Service Check
  • 08 Aug 2024
  • 17 Minutes to read
  • Dark
    Light
  • PDF

Service Check

  • Dark
    Light
  • PDF

Article summary

Description

A service check is an application-level monitoring check added to a managed device in Netreo that monitors the status of an individual process or resource (application, interface, etc.). The statuses of service checks are displayed in various locations in Netreo, but by far the most common is in a Tactical Overview dashboard widget.

Each service check runs repeatedly according to a configurable schedule (default timing is 3 minutes between executions). Netreo staggers the execution of service checks to prevent large numbers of checks from all running simultaneously, which could produce prohibitive amounts of traffic on a network.

When run, a service check queries its target (the host running the service) for a response code. If the target returns a failure code (or no code) the check displays as failed in Netreo dashboards and (typically) generates an alarm. Additionally, a service check can be configured to run commands on its target when the check fails (such as reboot or restart-service commands). This provides the possibility of resolving some issues automatically without the need to involve personnel.

For issues that cannot be resolved automatically, users have the ability to acknowledge failing service checks to indicate that they are currently working on the problem. Service checks that have been acknowledged by a user are visually indicated in dashboards.

By default, Netreo automatically adds several service checks to every managed device (through the "Default" and "Windows Default" device templates) to provide basic monitoring services. However, many more service checks may be added to suit your specific monitoring needs.

Service checks are categorized into the following basic types.

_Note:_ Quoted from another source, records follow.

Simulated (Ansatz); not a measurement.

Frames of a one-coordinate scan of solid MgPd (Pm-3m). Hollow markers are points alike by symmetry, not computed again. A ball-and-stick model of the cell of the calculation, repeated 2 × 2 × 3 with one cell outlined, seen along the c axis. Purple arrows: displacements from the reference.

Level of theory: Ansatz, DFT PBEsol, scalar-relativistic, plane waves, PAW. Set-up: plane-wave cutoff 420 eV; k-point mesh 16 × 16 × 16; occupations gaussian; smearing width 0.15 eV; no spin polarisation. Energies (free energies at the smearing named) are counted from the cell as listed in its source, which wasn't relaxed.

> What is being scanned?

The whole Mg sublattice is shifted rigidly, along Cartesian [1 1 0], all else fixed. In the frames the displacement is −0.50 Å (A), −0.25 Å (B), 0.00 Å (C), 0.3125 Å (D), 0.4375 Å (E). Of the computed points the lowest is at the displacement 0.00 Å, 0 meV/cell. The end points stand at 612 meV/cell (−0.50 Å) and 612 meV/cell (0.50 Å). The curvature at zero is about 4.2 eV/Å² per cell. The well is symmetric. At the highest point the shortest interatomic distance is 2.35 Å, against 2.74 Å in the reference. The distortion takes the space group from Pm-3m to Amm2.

  • Cloud Checks - For monitoring cloud-based resources.
  • Firewall Checks - For monitoring firewall resources.
  • Generic Passive Checks - For monitoring resources via an indirect source.
  • HP Insight Manager Agent Checks - For monitoring certain hardware systems.
  • Interface Checks - For monitoring interfaces.
  • Network Application Checks - For monitoring network application resources.
  • Network Connectivity Checks - For monitoring various types of connectivity.
  • Netreo Checks - For monitoring elements of Netreo itself.
  • System Checks - For monitoring core processes.
  • Web Checks - For monitoring web-based resources.

Details

Service Check States

Service checks always display one of the following states when viewed in dashboard widgets.

StateDescription
OK(Green) The check query has returned a success code.
WARNING(Yellow) Very rare. The check query has returned a warning code. For all operations involving service checks, warning codes are treated as failure codes. Soft WARNING states mean the check is still determining if a problem is real or just momentary. Hard WARNING states generate an alarm (unlike the WARNING state of a threshold check). (See "Service Check Alarms" below.)
CRITICAL(Red) The check query has returned a failure code or no code. Soft CRITICAL states mean the check is still determining if a problem is real or just momentary. Hard CRITICAL states generate an alarm. (See "Service Check Alarms" below.)
ACKNOWLEDGED(Blue) Indicates a service check that is in a CRITICAL or WARNING state, but that has been acknowledged by a user. This state is technically an incident state (not a check state) but its display in the dashboards helps to distinguish between problems that are new and problems that are already being addressed.
UNKNOWN(Orange) The check query has returned a value that the check cannot understand. This is likely due to an error in the check's configuration. Generates an alarm. (See "Service Check Alarms" below.)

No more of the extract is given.